I have a AVRO schema which is currently in single avsc file like below. Now I want to move address record to a different common avsc file which should be referenced from many other avsc file. So Customer and address will be separate avsc files. How can I separate them and and have customer avsc file reference address avsc file. Also how would both the files can be processed using python. I am currently using fast avro in python3 to process the single avsc file but open to use any other utility in python3 or pyspark.
File name - customer_details.avsc
[
{
"type": "record",
"namespace": "com.company.model",
"name": "AddressRecord",
"fields": [
{
"name": "streetaddress",
"type": "string"
},
{
"name": "city",
"type": "string"
},
{
"name": "state",
"type": "string"
},
{
"name": "zip",
"type": "string"
}
]
},
{
"namespace": "com.company.model",
"type": "record",
"name": "Customer",
"fields": [
{
"name": "firstname",
"type": "string"
},
{
"name": "lastname",
"type": "string"
},
{
"name": "email",
"type": "string"
},
{
"name": "phone",
"type": "string"
},
{
"name": "address",
"type": {
"type": "array",
"items": "com.company.model.AddressRecord"
}
}
]
}
]
import fastavro
s1 = fastavro.schema.load_schema('customer_details.avsc')
How can split the schema in different file where address record file can be referenced from other avsc file. Then how would I process multiple avsc files using fast Avro (Python) or any other python utility?

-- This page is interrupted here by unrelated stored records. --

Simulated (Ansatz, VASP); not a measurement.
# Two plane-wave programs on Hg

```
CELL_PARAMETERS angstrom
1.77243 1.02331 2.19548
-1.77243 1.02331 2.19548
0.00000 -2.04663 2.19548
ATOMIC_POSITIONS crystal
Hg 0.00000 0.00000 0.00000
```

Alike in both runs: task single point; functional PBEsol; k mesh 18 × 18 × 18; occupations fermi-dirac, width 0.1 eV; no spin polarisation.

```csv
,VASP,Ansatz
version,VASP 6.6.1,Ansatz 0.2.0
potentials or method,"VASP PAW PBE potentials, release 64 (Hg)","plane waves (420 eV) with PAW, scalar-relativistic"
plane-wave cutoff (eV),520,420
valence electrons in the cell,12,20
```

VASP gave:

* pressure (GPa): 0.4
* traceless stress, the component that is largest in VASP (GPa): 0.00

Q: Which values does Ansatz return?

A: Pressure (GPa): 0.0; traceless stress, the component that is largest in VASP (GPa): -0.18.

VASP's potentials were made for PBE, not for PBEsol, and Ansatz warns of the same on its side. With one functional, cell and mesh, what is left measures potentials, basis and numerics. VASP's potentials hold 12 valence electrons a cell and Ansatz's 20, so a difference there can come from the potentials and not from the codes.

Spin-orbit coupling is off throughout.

To do this, the schema for the AddressRecord
should be in a file called com.company.model.AddressRecord.avsc
with the following contents:
{
"type": "record",
"namespace": "com.company.model",
"name": "AddressRecord",
"fields": [
{
"name": "streetaddress",
"type": "string"
},
{
"name": "city",
"type": "string"
},
{
"name": "state",
"type": "string"
},
{
"name": "zip",
"type": "string"
}
]
}
The Customer
schema doesn't necessarily need a special naming convention since it is the top level schema, but it's probably a good idea to follow the same convention. So it would be in a file named com.company.model.Customer.avsc
with the following contents:
{
"namespace": "com.company.model",
"type": "record",
"name": "Customer",
"fields": [
{
"name": "firstname",
"type": "string"
},
{
"name": "lastname",
"type": "string"
},
{
"name": "email",
"type": "string"
},
{
"name": "phone",
"type": "string"
},
{
"name": "address",
"type": {
"type": "array",
"items": "com.company.model.AddressRecord"
}
}
]
}
The files must be in the same directory.
Then you should be able to do fastavro.schema.load_schema('com.company.model.Customer.avsc')